One of the few benefits of the Donald Trump presidency is that many smart journalists are now writing about white evangelicals in an effort to understand these Christians who make up his most loyal constituency.  

The challenge is that so many great articles are appearing that it is difficult to keep up. In this post and the next we will provide links to and brief comments about four of the best articles that have appeared in just the last three weeks. One note: given Trump’s appalling treatment of women and the apparent lack of concern on the part of white evangelicals, it does not seem mere coincidence that all four of these articles are written by women (there is one male co-author in the mix).

The fact that O’Gieblyn is a former evangelical contributes to the power of this remarkable article, which is the cover story in the current Harper’s. She cogently explains how Pence and his Christian Right supporters draw upon the story of Babylonian exile to tell the story of their own persecution in America and the return of the persecuted to power, the latter thanks to a pagan leader (then Cyrus, now Trump) who is carrying out God’s plan to protect His chosen people (then the Hebrews, now the evangelicals). It will seem incredible to many readers that Pence can straight-facedly claim that – as quoted by O’Gieblyn – “no people of faith face greater hostility or hatred than followers of Christ.” However bizarre it may seem, the persecution trope is now commonplace in American evangelicalism, and Pence is simply channeling leaders such as Ken Ham who believe that, as we report in Righting America, “in what was and should be Christian America, true Christians are in the minority, true Christians are the downtrodden and the persecuted, true Christians are portrayed as the enemy, and true Christians are seen as ‘fair game’ for ‘brazen’ attacks that ‘are vicious, slanderous, and full of lies and hatred’” (162-3).
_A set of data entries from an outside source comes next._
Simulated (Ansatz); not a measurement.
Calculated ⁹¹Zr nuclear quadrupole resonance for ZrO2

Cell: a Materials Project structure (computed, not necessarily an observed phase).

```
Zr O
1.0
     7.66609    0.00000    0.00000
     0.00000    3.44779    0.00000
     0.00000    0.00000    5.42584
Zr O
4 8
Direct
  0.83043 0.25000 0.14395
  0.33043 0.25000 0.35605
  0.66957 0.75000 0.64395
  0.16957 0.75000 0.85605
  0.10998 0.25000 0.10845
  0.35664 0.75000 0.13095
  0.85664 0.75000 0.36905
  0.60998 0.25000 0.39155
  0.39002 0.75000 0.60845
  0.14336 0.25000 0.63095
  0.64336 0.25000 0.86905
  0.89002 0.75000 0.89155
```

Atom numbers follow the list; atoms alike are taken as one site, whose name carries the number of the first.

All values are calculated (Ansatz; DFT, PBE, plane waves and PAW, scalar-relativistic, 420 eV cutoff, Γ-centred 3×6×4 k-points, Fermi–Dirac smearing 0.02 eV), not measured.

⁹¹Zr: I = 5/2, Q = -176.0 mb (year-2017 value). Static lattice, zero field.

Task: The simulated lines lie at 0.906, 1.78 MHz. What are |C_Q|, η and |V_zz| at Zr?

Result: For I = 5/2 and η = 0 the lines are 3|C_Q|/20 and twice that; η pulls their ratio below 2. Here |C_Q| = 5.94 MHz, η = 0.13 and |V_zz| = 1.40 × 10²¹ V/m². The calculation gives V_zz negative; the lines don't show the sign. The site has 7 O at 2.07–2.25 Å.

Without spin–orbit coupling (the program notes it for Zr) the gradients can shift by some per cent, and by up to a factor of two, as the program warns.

The print version of this scathing article is entitled “Church of Hypocrisy.” Pollitt convincingly argues that evangelicals have willingly sold their souls to the staggeringly immoral Donald Trump for the promise of ending Roe v. Wade, rolling back gay rights and civil rights legislation, and breaking down the wall separating church and state. For Pollitt, the silver lining is that this Trumpian bargain has brought “the discrediting of evangelical Christianity,” as now “everyone is laughing” at their jaw-dropping hypocrisy. Some readers will be discomfited by Pollitt’s harsh tone and her glee at the unmasking of conservative Protestantism – but there is no getting around the fact that she accurately describes how many Americans now see evangelicals, and for good reason. More than this, and this is not something Pollitt discusses, many evangelicals – particularly evangelical youth – are equally appalled by what the embrace of Trump has revealed about white evangelicalism in the United States. Who knows what all this means for the future American evangelicalism in the future . . . but surely evangelicals do not need to be told that selling one’s soul never works out in the end.